[PATCH] Added asm ISB as asm pause for ngx_cpu_pause() for aarch64

Wed Dec 13 00:16:46 UTC 2023

Hello!

On Mon, Dec 11, 2023 at 05:09:17PM -0600, Julio Suarez wrote:

> Hi Maxim,
> 
> > Nitpicking: Added ISB as ngx_cpu_pause() for aarch64.
> 
> Yes, we can make that change.
> 
> > Could you please clarify what do you mean by "a bug"? An empty 
> > ngx_cpu_pause() is certainly not a bug, it's just a lack of a more 
> > optimal solution for the particular architecture.
> 
> Agree, not a bug. I'm in a team that focuses on performance, so 
> sub-optimal performance is a "bug" to us. This is not a functional bug. 
> Replacing the word bug with "sub-optimal" is more appropriate.
> 
> When a delay like the PAUSE that is there for x86 is added, there is a 
> 2-5% increase in the number of requests/sec Arm CPUs can achieve under 
> high load.
> 
> Yes, the test setup is very similar to what's described here (note, 
> those particular instances in the blog isn't what I tested):
> 
> https://community.arm.com/arm-community-blogs/b/infrastructure-solutions-blog/posts/nginx-performance-on-graviton-3
> 
> Also, we tested on Nginx Open Source (without JWT), not Nginx-Plus like 
> in the blog.

The only nginx configs I see there (or, rather, in linked 
articles) do not use neither shared memory zones nor thread pools.  
That is, ngx_cpu_pause() is not used in these configurations at 
all.

If you think it was actually used in your tests, could you please 
provide nginx configuration you've used for testing?

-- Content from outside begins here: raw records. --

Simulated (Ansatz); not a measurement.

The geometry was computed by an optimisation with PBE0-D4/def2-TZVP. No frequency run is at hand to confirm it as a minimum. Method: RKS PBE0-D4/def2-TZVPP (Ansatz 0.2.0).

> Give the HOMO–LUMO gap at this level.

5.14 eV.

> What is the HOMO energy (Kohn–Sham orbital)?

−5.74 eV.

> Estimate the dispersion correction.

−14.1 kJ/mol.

If nginx configs you've used do not actually contain shared memory 
zones or thread pools, the performance changes you are seeing, 
even if these are statistically significant (see below about 
ministat(1)), might be the result of code alignment changes.  
MySQL bug mentioned below uses -falign-{functions,jumps}=64
to minimize effects of the code alignment changes 
(https://bugs.mysql.com/bug.php?id=100664), it might worth to do 
the same.

> We tested for the max RPS of a 512B file that can be pulled through a 
> reverse proxy. We select the number of upstreams to be large (8 to be 
> exact), they are also high in core count (16+ CPU). The load generator 
> node is also large (64 CPUs). This ensures the bottleneck is at the 
> reverse proxy. We test small files because large files make the test 
> network bounded, while smaller files make the test CPU bounded.
> 
> I tested both ISB and YIELD (will talk about YIELD further below).
> 
> Results of these tests are something like this:
> 
> ISB uplift from no delay across 3 runs:
> 
> - 2 CPU: 1.03 - 1.22%
> 
> - 4 CPU: 2.70 - 10.75% (I'm treating the 10.75% here as an outlier, 
> dropping that 10.75% gets ~5% on the high end of the range, hence why 
> I'm just saying ~2-5% in change log, I don't want to overstate the perf 
> improvement)
> 
> - 8 CPU: 1.1 -2.33%
> 
> 
> YIELD uplift from no delay across 3 runs:
> 
> - 2 CPU: 0 - 0.51%
> 
> - 4 CPU: 0 - 1.41%
> 
> - 8 CPU: 1.05 - 2.31%
> 
> ISB produced the highest uplift, particularly for a 4 CPU reverse proxy. 
> Hence why I submitted with ISB. Still, we see benefit with YIELD too.
> 
> Variation comes from tearing down cloud infrastructure and redeploying. 
> Results can vary depending on where you land in the data center. I'm 
> intentionally leaving out exactly which HW/cloud I used in this data, 
> but I can say we see similar uplift across a variety of Arm systems.

Could you please share some raw numbers from different tests?  It 
would be interesting to see ministat(1) results.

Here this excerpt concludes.